A bittersweet evening: Alston At Home

The Place, London
November 28, 2019

Charlotte Kasner

For some of the last performances of Richard Alston’s company, barring an unlikely last-minute reprieve, he introduced selections ranging from 1970 to the world premiere of a new piece for London Contemporary Dance School students.

It was a quiet roar in the language of choreography, Alston and his company proving that they have plenty more mileage left. No point in roaring loudly, Alston knows, for Arts Council England are deaf when it comes to their erroneous obsession with youth. Long gone are the days when funding was available for art that was simply deemed likely to be good.

Elly Braund in Red RunPhoto Chris Nash
Elly Braund in Red Run
Photo Chris Nash

The solo and duet presented from Nowhere Slowly is the earliest extant piece from Alston’s work at The Place where he arrived as a scholarship student in 1969. Alston and Sue Davies danced the duet in 1970, performed here by Monique Jonas and Nahum McLean, with the solo by Jennifer Hayes. Nearly half a century of continuity and knowledge passed on from the horse’s mouth to these lucky young dancers. Although reasonably simple in its execution, the piece is not in any way dated.

Blue Schubert Fragments from two years later had luckily been captured on film and represented the first use that Alston made of romantic music, in this instance the adagio from Schubert’s Death and the Maiden. Alston’s choreographic vocabulary had already developed, the dance enfolding in such a manner as to demonstrate the way it was created, with layer upon layer of movement until all moved in synchronicity. The strength of technique and fluidity of movement was already much in evidence.

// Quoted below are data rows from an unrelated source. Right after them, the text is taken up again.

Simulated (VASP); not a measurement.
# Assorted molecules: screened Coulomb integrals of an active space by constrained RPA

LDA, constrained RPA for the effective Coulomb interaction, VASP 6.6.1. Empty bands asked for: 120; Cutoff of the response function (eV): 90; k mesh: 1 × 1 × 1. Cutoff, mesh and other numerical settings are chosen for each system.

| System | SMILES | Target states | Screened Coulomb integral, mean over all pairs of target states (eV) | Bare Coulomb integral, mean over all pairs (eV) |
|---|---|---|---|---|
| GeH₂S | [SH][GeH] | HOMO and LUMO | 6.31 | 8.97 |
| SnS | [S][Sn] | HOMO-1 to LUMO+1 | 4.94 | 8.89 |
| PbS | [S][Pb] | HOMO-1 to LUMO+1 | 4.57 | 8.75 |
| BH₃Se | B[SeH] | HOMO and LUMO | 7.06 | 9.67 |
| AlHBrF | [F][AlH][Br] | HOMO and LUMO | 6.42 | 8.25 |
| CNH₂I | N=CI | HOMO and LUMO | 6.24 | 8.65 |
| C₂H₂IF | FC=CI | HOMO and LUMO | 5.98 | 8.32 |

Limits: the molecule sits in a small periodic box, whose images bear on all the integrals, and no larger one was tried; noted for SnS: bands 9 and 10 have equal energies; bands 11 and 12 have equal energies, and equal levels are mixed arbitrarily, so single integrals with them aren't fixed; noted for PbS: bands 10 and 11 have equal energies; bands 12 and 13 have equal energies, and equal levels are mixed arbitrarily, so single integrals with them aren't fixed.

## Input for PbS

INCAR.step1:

Nicholas Shikkis and Elly Braund in Detour by Martin Lawrance Photo Chris Nas
Nicholas Shikkis and Elly Braund in Detour
Photo Chris Nas

Bari is a world premiere set to a modern reworking of southern Italian pizzica music that, like the tarantella is said to be connected to the reaction of people bitten by ‘tarantulas’. (The spider concerned is actually Lycosa tarantula that takes its name from the Taranto region of Italy, not a ‘tarantula’ in the current, common usage of the term, but a wolf spider).

The ten student dancers gave an energetic account of themselves in a work that weaves complex moves and challenging technique into a lively whole. Like a section of a Bruegel painting, there always seems to be something going on: a challenging balance here, rapid footwork there. This work deserves a longer life whatever the fate of the company.

Isthmus dates from 2012 and was created to celebrate Bob Lockyer’s 70th birthday. It is clear that neither septuagenarian has let time stand still, nor their dancers who flit hither and thither with intricate footwork and tricky balances. Torsos twist away from hips and even in moments of stillness, dancers look as if they are frozen in action like a painting of a speeding skater.

Detour, made last year, brought the first half to a close, partly accompanied by a fiendish score for solo marimba and a remixed percussion piece, as seven dancers meld and part in duets and trios, which, as in Bari, form chains of continuous action. The stage may be comparatively small, but the dancers have a breadth of movement that is often lacking and cover the stage with control and mastery.

Red Run from 1998 uses modern jazz rhythms to accompany dance that is almost aggressive in its energy. Dancers punch the air with their feet as they jump and fists are clenched. Lighting is used very effectively, towards the end looking as if scribbles have been scrawled across the stage with a light pen that throws the dancers into sinister light and shade and play tricks with the perception of the body.

The evening ended with Cunningham Centennial Solos created last year for a performance at the Barbican. Sue Davies and Hannah Kidd, the later hot footing it from teaching to cover for an injured Elly Braund, proved that we do not see enough of older dancers on stage. What a fitting work for the finale which, although a tribute to Cunningham, also surely made reference to Alston’s life-long adherence to tai-chi.

This gentle gentleman has vowed to carry on in any way that he can. Judging by the large number of excited young people in the audience – the most diverse in age I have seen for any dance in a long time – this is exactly what is attracting ‘youth’ to the theatre so he will have no lack of audience.